While the world economy crumpled, Klebba launched his own furniture studio, Phloem. He devised a unifying system of angular components: his dressers, chairs, footstools, desks, and beds share a common geometry in their basic structural elements. “The whole point was to go through a process that led to a cool, sharp profile,” he says, “and make the process repeatable, setting a template we can use again. We make some sides, then we trap things between them.”

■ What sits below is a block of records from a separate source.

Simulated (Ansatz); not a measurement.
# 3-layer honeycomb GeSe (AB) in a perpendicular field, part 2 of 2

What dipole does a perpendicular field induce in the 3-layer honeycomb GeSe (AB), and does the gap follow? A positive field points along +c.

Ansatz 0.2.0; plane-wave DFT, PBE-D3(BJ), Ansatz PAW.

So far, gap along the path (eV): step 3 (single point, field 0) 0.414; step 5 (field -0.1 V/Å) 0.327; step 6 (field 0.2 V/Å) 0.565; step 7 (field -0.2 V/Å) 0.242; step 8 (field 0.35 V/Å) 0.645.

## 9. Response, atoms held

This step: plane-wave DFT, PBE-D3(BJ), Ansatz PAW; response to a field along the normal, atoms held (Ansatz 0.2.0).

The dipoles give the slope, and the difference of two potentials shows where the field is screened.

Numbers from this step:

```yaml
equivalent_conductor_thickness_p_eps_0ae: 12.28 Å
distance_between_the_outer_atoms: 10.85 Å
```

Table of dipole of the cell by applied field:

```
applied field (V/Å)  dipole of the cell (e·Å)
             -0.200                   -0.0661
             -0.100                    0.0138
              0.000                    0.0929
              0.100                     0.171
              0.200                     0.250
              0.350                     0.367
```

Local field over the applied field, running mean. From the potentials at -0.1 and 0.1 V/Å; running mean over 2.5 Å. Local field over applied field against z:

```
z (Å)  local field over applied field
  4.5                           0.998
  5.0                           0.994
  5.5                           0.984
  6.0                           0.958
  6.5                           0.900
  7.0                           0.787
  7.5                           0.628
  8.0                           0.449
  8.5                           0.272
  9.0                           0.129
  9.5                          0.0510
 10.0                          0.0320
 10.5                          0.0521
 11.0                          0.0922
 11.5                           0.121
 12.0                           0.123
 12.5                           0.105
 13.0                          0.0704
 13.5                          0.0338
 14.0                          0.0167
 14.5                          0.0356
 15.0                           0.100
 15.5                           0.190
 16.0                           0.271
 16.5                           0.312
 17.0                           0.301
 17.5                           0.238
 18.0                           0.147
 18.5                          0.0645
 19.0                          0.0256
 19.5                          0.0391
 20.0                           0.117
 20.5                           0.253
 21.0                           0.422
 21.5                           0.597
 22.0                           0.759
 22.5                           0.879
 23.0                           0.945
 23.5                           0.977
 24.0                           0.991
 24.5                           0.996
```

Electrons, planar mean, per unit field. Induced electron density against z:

His furniture hits notes of urbane midcentury cool without slipping into retro pastiche. “I design for many different kinds of environments,” Klebba says. “I feel like our Peninsula chair could be in a really modernist steel cube of a house, or in an Old Portland house.” And while his palette of rich hardwoods and wool upholstery evokes luxury, Phloem’s disciplined reliance on a few key design elements recalls the company’s origins in gritty, thrifty times. 

“Having a template frees you more than you would think,” Klebba says. “If you nurture that template, you can create an effect that’s somewhat similar to a musician’s or artist’s body of work. If you look at the whole thing, you see evolution, but you also see consistency and commonality and point of view.”

OVED VALADEZ: Industry

Oved Valadez remembers seeing the original iPod in 2001 while studying to be a painter in Chicago. “The question of who delivered this—who delivered 1,000 songs to your pocket? I found that very intriguing,” Valadez recalls. He switched majors to industrial design. 

“In order to truly connect with people, it’s not done through a painting,” he says. “It’s done through experiences, objects, products. This is the process of bringing something to life.”

Born outside of Guadalajara, Mexico, Valadez moved to Portland in 2004 to work for the design firm Ziba. In 2011, he and four other defectors left to form their own studio, Industry. From the company’s spare offices in Northwest Portland, Valadez has designed products and services for TDK, Nike, Starbucks, and Intel. Most recently, the firm created the “ultimate” urban bicycle for Oregon Manifest’s nationwide design competition: a maintenance-free ride with GPS navigation built into the frame, steering the cyclist with vibration only.

For Valadez, good design is as much about process as about ideas. Industry’s philosophy of “adaptive innovation” aims to move from abstract concepts to physical products as quickly as possible, relying heavily on 3-D printing and speedy prototyping. “A lot of the big agencies start with a linear process: a long, strategic point of view,” he says. “But you can’t just prototype on-screen. Having an object is the only way to do that. We quickly iterate. It’s naturally making things better.”